Bishop Guy Erwin’s Statement on the Thousand Oaks Shooting

“Blessed are those who mourn, for they will be comforted.” In his Sermon on the Mount, Jesus reminds us that God is very close to those who grieve, and brings them solace.

Late last night, an assailant opened fire in a popular bar in Thousand Oaks, California, and killed 12 persons, including the first law enforcement officer to respond. Many others were injured. Many of the patrons of the bar were local college students, some from our own California Lutheran University nearby.

It is impossible to express how deeply shocked and saddened I (and all of us) are by this tragic event. Our hearts go out to the families of the victims, and to those who are being treated for their injuries. We are grateful for the care being shown for the victims by members of the community.

Our special care right now is for the California Lutheran University community, which has been deeply affected by this tragedy: as our students and staff mourn their friends, waiting in suspense for word on the condition of the injured, the Cal Lutheran community has itself been wounded, and its sense of security shattered by this violent act.

It may never be possible to know what motivated the person who committed this crime, but tragically, such events are not rare in our nation, and—increasingly—mass shootings have become commonplace in America. What must we do, as a nation, to confront this unacceptable “new normal”?

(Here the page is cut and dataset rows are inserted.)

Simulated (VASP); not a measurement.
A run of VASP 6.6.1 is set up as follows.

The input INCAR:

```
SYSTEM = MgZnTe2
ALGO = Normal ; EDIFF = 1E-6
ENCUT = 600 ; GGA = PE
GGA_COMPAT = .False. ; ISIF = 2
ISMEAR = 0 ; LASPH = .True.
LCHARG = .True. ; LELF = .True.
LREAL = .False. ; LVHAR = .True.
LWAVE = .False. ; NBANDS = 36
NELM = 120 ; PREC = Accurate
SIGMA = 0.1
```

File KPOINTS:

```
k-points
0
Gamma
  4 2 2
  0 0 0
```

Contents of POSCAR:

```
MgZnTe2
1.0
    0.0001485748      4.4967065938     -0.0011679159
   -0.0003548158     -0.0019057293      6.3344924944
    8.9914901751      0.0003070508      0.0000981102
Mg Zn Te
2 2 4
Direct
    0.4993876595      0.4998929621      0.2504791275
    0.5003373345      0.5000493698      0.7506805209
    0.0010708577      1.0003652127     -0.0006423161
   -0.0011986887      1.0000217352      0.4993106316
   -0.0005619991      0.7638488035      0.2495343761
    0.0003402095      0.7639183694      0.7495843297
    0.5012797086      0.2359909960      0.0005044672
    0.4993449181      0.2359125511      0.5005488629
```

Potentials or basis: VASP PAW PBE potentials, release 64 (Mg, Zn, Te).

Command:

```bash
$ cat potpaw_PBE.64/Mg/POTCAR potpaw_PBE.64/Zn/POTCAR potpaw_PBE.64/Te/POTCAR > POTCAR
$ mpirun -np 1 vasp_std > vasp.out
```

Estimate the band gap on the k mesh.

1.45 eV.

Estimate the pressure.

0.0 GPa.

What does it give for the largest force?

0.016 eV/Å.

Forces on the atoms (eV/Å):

We live in a culture full of violence, even violence as entertainment. We live in a culture in which mental illness is not recognized for the great problem it is, and those damaged by their experience of violence do not receive the help they need. We live in a world in which, increasingly, selfishness is promoted over the common good. And we are a nation awash in guns.

I call on all Christians, and all who receive this message, to consider how we each can work to reduce violence in our society, to resist its glorification in the public forum, and to care more deeply for the welfare of those caught up in cycles of under-treated mental illness. I call on all of us to join in promoting a more peaceful society by connecting with neighbors and friends so that no one suffers alone.

I ask for your prayers for peace and healing, but I ask also for you to take action in your neighborhoods and communities, in your political lives as well as your lives of faith, to fight the scourge of violence in our midst. Jesus also says “Blessed are the peacemakers, for they shall be called children of God.”

May God be with Cal Lutheran, with Thousand Oaks, and with all of us in this troubled time; may you find healing and consolation in your friends and your faith, and may you find new resolve to resist the impulses toward violence that threaten to tear us apart.

God bless you all.

Comments(5)

  1. Beverly Pandora says

    I so understand…two of my daughters, son-in-law and friends were apart of the Las Vegas massacre ~~ not injured physically but mentally. Once again another senseless and needless incident.

    Yes, God bless all

  2. Marilyn Tabor Duba says

    Amen. Indeed, I appreciate your words. Thank you. We are a nation that needs help in many directions. May we open up to God’s desire to hear from us, may we talk with Him, privately and with others & take His directions for us.

  3. Rt.Rev.Manlun, Bishop says

    So sad to hear this news. This type of shooting offen happened twice in a year in US.
    I really
    mourned the untimely dismissed of the alumni and my prayer is speedy recovery of the enjuirie, victims
    May the gives peace
    Manlun

  4. Joan Gray says

    Thank you Bishop Erwin!

  5. John says

    Thank you for this. Your acknowledgment of our violent culture and our societal unwillingness to effectively treat mental illness is very, very helpful. I noticed that you avoided one important word in your message: Gun. Nothing about gun control, or the effect of guns on public health. As a father who lost a daughter to suicide by gun, let me share some sobering facts. 2/3’s of all US gun deaths are not the result of homicides, terrorist attacks, police shootings, or gang violence. 2/3’s of all gun deaths in the US are suicides. Someone in a flash moment of anger or despair picks up a gun and they are gone. The U.S suicide rate is now the highest in US history, and rising. We have a suicide rate 8 times higher than any other country. There are several contributing factors involved of course, but gun availability is critical. Most suicides in the US are a result of a sudden, flash decisions. Where there is no gun available, most suicide attempts fail. Where there is a gun involved, most suicide attempts succeed. If we look clearly at the numbers, the right to bear arms is no longer about self protection or power. The right to bear arm has overwhelming become about the opportunity to bury your loved ones.